Access to information is a key ingredient to a functioning democracy. Something I was unaware of was that many reports (not just classified reports) produced by Congress are unavailable to the public. The information in these reports is routinely used by politicians in speeches and congressional testimony. How can we repond to politicians statements if we don’t have access to the same information they do? Well, now we can. The folks over at the Center for Democracy and Technology have just made it easier to get a hold of these reports by creating a website that provides access to thousands of congressional reports.
The site — www.opencrs.com — links more than a half-dozen existing collections of nearly 8,000 reports from the Congressional Research Service and centrally indexes them so visitors can find reports containing specific terms or phrases.
It also encourages visitors to ask their lawmakers to send them any reports not yet publicly available — and gives detailed instructions to do this — so these can be added to the collection. None of the reports is classified or otherwise restricted.

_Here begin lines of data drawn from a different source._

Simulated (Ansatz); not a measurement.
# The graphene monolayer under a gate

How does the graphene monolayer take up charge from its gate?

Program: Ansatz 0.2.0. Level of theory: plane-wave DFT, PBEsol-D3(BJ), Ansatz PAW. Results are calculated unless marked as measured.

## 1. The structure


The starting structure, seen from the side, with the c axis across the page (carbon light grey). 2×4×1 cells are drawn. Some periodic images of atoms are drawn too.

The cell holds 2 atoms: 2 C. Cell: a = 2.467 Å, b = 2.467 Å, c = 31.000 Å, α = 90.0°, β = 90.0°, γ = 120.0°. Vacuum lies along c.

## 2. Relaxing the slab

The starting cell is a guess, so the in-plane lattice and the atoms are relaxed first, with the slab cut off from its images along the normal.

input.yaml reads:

I’m sure that the information found at this site is going to provide plenty of inspiration for the members of the progressive blogosphere. Enjoy.
Highly recommended!
thank you
You can see what your Representative and Senators should be taking into account when they write legislation and vote. Not that they do!
Thanks for this, petewsh61. Are you connected with the project? There’s another good site at http://digital.library.unt.edu/govdocs/crs/index.tkl where you can search their collection of CRS reports by keyword, title, author, subject, and report number, and browse by subject. (of course— they’re librarians!) I’ll let them know about the Open CRS project — they will probably want to link.